The youth penalty: lower pay, lower benefits, higher sanctions
Recent Universal Credit changes will disproportionately affect young people

One of Universal Credit’s (UC’s) lesser known features is the Administrative Earnings Threshold (AET). While it might sound obscure, the AET determines the extent of conditions that someone on UC might have attached to their benefits. And more conditions means a higher likelihood of sanctions, like losing income if the conditions are not met.
In short, people getting UC need to be earning more than the AET to escape conditions around searching for work, or higher pay, that jobcentres attach to UC awards.
This is why a series of government decisions to raise the AET needs more attention, especially given that young people are likely to be most negatively affected.
AET increases are accelerating — widening the scope of conditionality and sanctions
Our report on in-work conditionality highlighted recent increases in the AET, and the government intends to go even further.
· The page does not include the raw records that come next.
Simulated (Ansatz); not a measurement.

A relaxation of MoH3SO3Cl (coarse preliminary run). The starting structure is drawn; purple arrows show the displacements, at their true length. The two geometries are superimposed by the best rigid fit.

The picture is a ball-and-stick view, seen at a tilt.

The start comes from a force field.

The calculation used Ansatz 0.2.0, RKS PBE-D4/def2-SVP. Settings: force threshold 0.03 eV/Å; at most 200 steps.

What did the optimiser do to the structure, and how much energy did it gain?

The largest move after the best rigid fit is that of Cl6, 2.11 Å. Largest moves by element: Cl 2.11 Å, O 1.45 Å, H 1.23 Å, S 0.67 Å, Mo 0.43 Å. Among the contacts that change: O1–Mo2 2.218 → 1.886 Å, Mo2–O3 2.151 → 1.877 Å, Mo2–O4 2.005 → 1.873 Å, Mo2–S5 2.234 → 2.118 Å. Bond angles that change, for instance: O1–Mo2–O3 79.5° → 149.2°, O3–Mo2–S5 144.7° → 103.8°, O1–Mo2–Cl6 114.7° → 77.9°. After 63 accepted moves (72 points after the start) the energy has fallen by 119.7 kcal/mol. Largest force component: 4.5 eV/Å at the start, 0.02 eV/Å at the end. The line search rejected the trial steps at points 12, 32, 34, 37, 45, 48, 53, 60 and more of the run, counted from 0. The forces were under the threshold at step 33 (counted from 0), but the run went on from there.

With a higher AET, more people on UC will earn less than the new threshold, unless they can quickly increase their hours or pay. In most cases, they’ll become subject to an intensive work search (IWS) regime, meaning stricter expectations of searching for higher paid work will be applied. Previously, they’d have fallen into the ‘light touch’ regime.
IWS means more strings are attached to UC awards, which may mean more people receive sanctions (withdrawal of or reductions in their benefits for a period of time) for things like if they fail to show they’ve been searching for higher-paid work, or miss a jobcentre appointment.
Young people will bear the brunt of these changes
We know from government data that young people on UC are already more likely to be subject to conditionality. And among those on UC subject to conditionality, young people are more likely to receive a sanction — particularly people in their early twenties (this is partly because they’re less likely to have a disability or long-term health condition, and so are more likely to be subject to the maximum job search requirements).
The AET changes are likely to make this situation worse. Equality impact assessments produced alongside the AET decisions show that young people are far more likely than other age groups to have earnings below the new threshold, and so are more likely to be subject to stricter conditionality.
Young people are facing a triple whammy
The explanation for this impact is relatively simple: most young people don’t qualify for the National Living Wage (NLW), even though it’s the reference point for calculating the AET. The NLW rate of £10.42 per hour is only available to those aged 23 or over. People aged 17 or below, 18–20 and 21–22 are eligible instead for National Minimum Wage (NMW) rates of, respectively, £5.28, £7.49 and £10.18 per hour.
This means low-income young people have to work more than older groups to rise above the AET, even more now as the threshold increases.

A 20 year-old on the NMW, for example, would have to work more than 25 hours per week, and a 17 year-old more than 35 hours per week, in order to reach the new threshold (in contrast to 18 hours for people aged 23 or over).
This is on top of the fact that people aged 24 or under already get lower rates of UC — a standard allowance of £291.11 per month for single recipients, compared to £368.74 per month for those 25+. Single people aged under 35 without children also receive lower amounts of additional support for housing costs.
As it stands Gen Z face a lower minimum wage, lower benefits, and tougher conditionality requirements than older workers receiving UC. We may all dream of being 20 again, but seeing the state of welfare today for the youngest workers, I think most of us might think twice.